Hello,
I am trying to ingest CSV data with Auto Loader from an Azure Data Lake. I want to perform batch ingestion by using a scheduled job and the following trigger:
.trigger(availableNow=True)
The CSV files are generated by Azure Synapse Link. If more than five minutes have passed since the last recorded change to a table in Microsoft Dataverse, a new CSV file gets written to the data lake recording the changes made. In the following five minutes, the new CSV file can still get rows inserted into it if a change to the table is made.
If Auto Loader gets triggered right after a new CSV file is created, it could potentially miss out on changes that will be written to the (now already ingested) CSV file.
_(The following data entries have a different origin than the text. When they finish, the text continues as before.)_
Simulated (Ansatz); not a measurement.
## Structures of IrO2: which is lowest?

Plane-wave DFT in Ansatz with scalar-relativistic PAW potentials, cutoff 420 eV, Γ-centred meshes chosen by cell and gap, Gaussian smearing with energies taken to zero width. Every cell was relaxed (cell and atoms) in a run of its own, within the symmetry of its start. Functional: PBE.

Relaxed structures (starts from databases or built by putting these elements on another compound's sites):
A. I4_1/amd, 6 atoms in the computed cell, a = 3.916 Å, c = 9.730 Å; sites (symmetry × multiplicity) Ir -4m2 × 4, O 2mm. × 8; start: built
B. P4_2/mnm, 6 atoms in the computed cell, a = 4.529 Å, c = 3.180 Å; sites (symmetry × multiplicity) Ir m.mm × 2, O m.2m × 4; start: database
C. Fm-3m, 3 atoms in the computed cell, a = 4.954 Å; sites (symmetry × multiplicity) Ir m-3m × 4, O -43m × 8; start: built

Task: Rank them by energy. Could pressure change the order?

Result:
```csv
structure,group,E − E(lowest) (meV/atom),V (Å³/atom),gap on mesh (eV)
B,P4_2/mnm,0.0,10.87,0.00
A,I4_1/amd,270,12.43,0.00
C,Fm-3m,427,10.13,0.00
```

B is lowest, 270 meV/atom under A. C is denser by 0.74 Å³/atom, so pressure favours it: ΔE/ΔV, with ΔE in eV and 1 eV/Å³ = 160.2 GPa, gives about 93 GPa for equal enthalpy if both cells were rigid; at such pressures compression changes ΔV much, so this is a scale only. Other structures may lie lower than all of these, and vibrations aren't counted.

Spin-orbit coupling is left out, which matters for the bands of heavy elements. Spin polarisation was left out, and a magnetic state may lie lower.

A solution that I thought would work was to use Auto Loader with the
modifiedBefore
option, and specify a timestamp of
datetime.utcnow() - timedelta(minutes=5)
This seemed to work at first: a file that isn't older than five minutes is successfully ignored. However, when Auto Loader is run again later, it doesn't ingest the CSV file that was previously ignored. It seems that Auto Loader registers the CSV file (which was less than 5 minutes old during the initial run) and therefore doesn't ingest the file during the second run when the CSV file is now older than 5 minutes.
Is this the intended behavior of the use of the modifiedBefore option? Or are my observations wrong? If this is the intended behavior, are there any simple workarounds achievable by setting another option in Auto Loader?
Thanks for any help with this,
Gil